Peter Gikaria Wambugu v Muhotetu Farmers Co.op Society [2014] KEELRC 516 (KLR) | Review Of Judgment | Esheria

Peter Gikaria Wambugu v Muhotetu Farmers Co.op Society [2014] KEELRC 516 (KLR)

Full Case Text

REPUBLIC OF KENYA

INDUSTRIAL COURT OF KENYA

AT NAIROBI

CAUSE NO. 952 OF 2011

(Before D.K.N. Marete)

PETER GIKARIA WAMBUGU…………………………………………….CLAIMANT

Versus

MUHOTETU FARMERS CO.OP SOCIETY…….…………………RESPONDENT

RULING

This is an application by way of Notice of Motion dated 27th February, 2012 and brought to court under a certificate of urgency of the same date.  The applicant prays for orders as follows;

1. THAT this Application be certified urgent and be heard ex parte in the first instance.

2. THAT this Honourable Court be pleased to re-open the matter for Hearing of the Respondent’s evidence and to review its Judgment delivered on 7th February, 2013.

3. THAT pending the hearing and determination of this Application, this Honourable Court be pleased to grant a stay of execution of its Judgment delivered on 7th February, 2013.

4. THAT the costs of this Application be costs in the cause.

The application is supported by the affidavit of Samuel Kagiri, the respondent’s chairman.

The claimant/respondent opposes the application for want of principles for granting the prayers sought and therefore submits that it is not merited.  That the allegations of collusion are in bad faith, an afterthought and not acted upon.  That the applicant is in bad faith and an abuse of the process of court and that he should not pay for the errors and omissions of others.

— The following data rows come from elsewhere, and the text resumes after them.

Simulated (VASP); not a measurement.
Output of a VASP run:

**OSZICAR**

The matter came for hearing variously until 24th February, 2014 wherein the parties agreed to dispose of the application through written submissions.

In her written submissions, the respondent/applicant reiterates his case and call for the ends of justice by a grant of the prayers sought.  She submits that an application for review can be brought to court on grounds not of discovery of new evidence or error on the face of record but also for any other sufficient reason.  She states that in the present case the court was misdirected by counsel at the time of closure of the defense case and therefore this anomaly which he sought to be cured by this application.  She relies on the authority of Romanus Okongo Ojiambo – vs - Henerico Ochiengi Kisumu HCC No. 15 of 2006which held as follows:

“The court takes notice that the applicant is a victim of his counsel’s negligence and/or ignorance and technicalities of procedure.  The purpose of the recent amendments to the Civil Procedure Act, namely Sections 1A and B was to enhance the powers of the Court to facilitate just expeditious, proportionate and affordable resolution of disputes.  Although the overriding objective has several aims, the principle aim is for the Court to act justly in every situation either where interpreting the law or exercising its powers.”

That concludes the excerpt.